Penang might be a small island* off the west coast of Peninsular Malaysia, but it is probably the country’s most popular destination to visit. Penang boasts a lot of heritage architecture, great street food, a mountain, and a small but pleasant national park on its northwestern coast. Penang was one of the British Empire’s former Straits Settlement, and its capital George Town is also a UNESCO World Heritage Site, which it shares with Malacca, another former Straits Settlement. With almost 40% of its population being Malaysian-Chinese, Penang has the highest proportion of Chinese in Malaysia and is one of the country’s most multicultural places.
The capital George Town has an extensive heritage district that boasts many historic colonial buildings including a fort, Chinese temples and halls, shophouses, churches, mosques, and mansions. This is similar to Ipoh, the inland city which was my previous stop on this trip, though much more extensive. Some of the buildings have been restored and look very new while those that had not still have a sort of old-time charm.
There are also several murals in various buildings, with the most well-known painted by Lithuanian artist Ernest Zacharevic (I only came across two or three of them but I wasn’t actively searching for them). Popular with tourists, Zacharevic painted them in 2012 for the George Town Festival. My favorite mural, the “Indian Fisherman,” was painted by another artist.

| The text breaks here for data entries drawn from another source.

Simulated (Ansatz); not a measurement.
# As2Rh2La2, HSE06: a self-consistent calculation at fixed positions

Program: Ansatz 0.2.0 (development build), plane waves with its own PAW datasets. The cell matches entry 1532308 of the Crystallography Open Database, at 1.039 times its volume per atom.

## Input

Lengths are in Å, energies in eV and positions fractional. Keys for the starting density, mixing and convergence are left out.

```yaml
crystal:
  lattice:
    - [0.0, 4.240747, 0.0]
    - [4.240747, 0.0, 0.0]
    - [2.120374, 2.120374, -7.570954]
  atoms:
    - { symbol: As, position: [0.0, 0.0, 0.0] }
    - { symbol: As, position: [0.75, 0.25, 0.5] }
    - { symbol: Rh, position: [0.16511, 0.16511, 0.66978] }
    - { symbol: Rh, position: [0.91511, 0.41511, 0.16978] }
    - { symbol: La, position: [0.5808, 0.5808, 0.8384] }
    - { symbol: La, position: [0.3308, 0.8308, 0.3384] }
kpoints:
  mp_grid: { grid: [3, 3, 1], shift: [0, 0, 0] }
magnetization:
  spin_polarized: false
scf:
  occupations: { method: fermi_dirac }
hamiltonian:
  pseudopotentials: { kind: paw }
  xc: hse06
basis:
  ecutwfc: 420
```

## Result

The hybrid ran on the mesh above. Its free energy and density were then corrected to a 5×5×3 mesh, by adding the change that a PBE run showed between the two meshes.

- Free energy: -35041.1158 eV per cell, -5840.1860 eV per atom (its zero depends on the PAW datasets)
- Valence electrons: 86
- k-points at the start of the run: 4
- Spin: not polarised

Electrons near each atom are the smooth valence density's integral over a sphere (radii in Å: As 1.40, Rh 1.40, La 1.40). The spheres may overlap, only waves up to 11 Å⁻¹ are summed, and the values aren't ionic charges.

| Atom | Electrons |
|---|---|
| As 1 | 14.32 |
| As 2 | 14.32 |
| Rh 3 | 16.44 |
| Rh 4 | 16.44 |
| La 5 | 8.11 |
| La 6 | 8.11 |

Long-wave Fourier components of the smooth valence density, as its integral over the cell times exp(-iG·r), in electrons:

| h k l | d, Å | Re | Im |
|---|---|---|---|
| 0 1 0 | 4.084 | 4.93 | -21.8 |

One of the most well-known sites is the Clan Jetties, several long waterfront piers along which entire Malaysian-Chinese clans live. I found several of them quite touristy with gaudy signs and lots of souvenir stalls, but there were also a couple of quiet ones. To be honest, I found the view of the sea from the end of the jetties more interesting than the actual jetties. As people actually live there, remember to be respectful when walking around and taking photos.
One notable piece of Chinese history in Penang is the Sun Yat-sen Museum, the preserved house where the Chinese revolutionary Sun, often considered the “father of modern China,” lived for several months in 1910. While there, he organized and raised funds from the local Chinese community in his efforts to overthrow the ruling Qing Dynasty. The house is a fine, elegant two-story dwelling that is very long and features open space in the centre.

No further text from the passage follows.